I came to the Indian Territory in 1892, with my husband, W.B. Gibson.  Before we were married, Mr. Gibson and his father had come to the Indian Territory and settled at Pauls Valley.

They came from Arkansas, bringing horses and buggies, and started a livery barn about the time the railroad was built through here.  W.B.Gibson went back to Arkansas and we were married in the Spring of 1892. 

Right after we were married we left for our new home at Pauls Valley.   There weren't very many people living here at that time.  There was a subscription school and a Presbyterian Church.   John Bradley and  C.J. Grant each owned general merchandise stores and Mr. Grant did banking business in his store.  The nearest furniture store was at Gainsville, Texas. Doctor Branham was the only doctor. Reverend Allen was the minister of the Presbyterian Church and this was the only church here at that time.  Jim Gwinn was the depot gent.

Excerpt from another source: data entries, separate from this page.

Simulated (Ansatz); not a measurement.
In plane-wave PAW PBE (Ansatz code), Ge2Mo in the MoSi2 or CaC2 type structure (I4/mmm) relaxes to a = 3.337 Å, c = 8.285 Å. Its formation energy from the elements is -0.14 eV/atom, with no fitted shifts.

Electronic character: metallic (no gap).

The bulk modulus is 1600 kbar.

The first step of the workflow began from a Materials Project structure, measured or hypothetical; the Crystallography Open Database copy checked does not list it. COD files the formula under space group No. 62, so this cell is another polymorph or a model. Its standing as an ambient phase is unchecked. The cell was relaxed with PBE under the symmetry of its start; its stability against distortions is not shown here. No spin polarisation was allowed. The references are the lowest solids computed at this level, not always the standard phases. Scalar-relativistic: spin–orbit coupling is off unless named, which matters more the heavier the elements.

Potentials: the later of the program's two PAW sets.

Corn was the main crop.  There was some cotton but nothing like there is now.  Zach Gardner owned the only grist mill and gin.  This gin and mill were located on the Washita River, east of Pauls Valley, and were operated by water power.  Court was established here in 1895.  Before court was established at Pauls Valley, it was held at Ardmore, Indian Territory, and at Paris, Texas.

There were deer, turkey and the black bear in this part of the country.   Zach Gardner's home and its surroundings were beautiful.  On Sundays there would be lots of people drive out to see his place.  He had several deer penned up and he owned a fine flock of turkeys and chickens.  His home was painted white and there was a white picket fence around it.  Mr. Gardner was a Chickasaw Indian and had located here on the river along in the later sixties, and built the first grist mill in this part of the country in the early seventies.

The first Presbyterian Aid Society was organized in 1896, and I was one of the twelve members.

When I came here what few stores and business houses were here faced the railroad track and the main street of Pauls Valley was called Smokey Row and believe me, it wasn't any place for a lady.   There were drinking and gambling places.  Our home wasn't very far from Smokey Row and I have heard guns fire several times at different times.  When I would ask my husband about it he would say, "So and so had a shooting scrape."  Pauls Valley was like most of the western towns.

It had its ups and downs.  This was a cattle and farming town.   There were some large farms around here and some large ranches.  Corn was cheap and there was plenty of it raised here.  There was plenty of water also, and as Pauls Valley was located on the main line of the Santa Fe Railroad, it made a good cattle town.  There were worlds of cattle fed and shipped from here after I came.

In 1898, J.M. Dorchester was appointed postmaster and served for a number or years.  In 1899, the telephones were put n the homes and Mr. Cam Gault was in charge of the telephone system.  When I came Pauls Valley was a shipping and receiving point.  The Indians from near Fort Sill would come here for their supplies that were shipped in.  Sometimes they camped for two or three days, waiting on supplies.  The Government Agent would get a steer for them and they would hold a big barbecue.  Several of the white people would go watch them.

I have lived in Pauls Valley since 1892.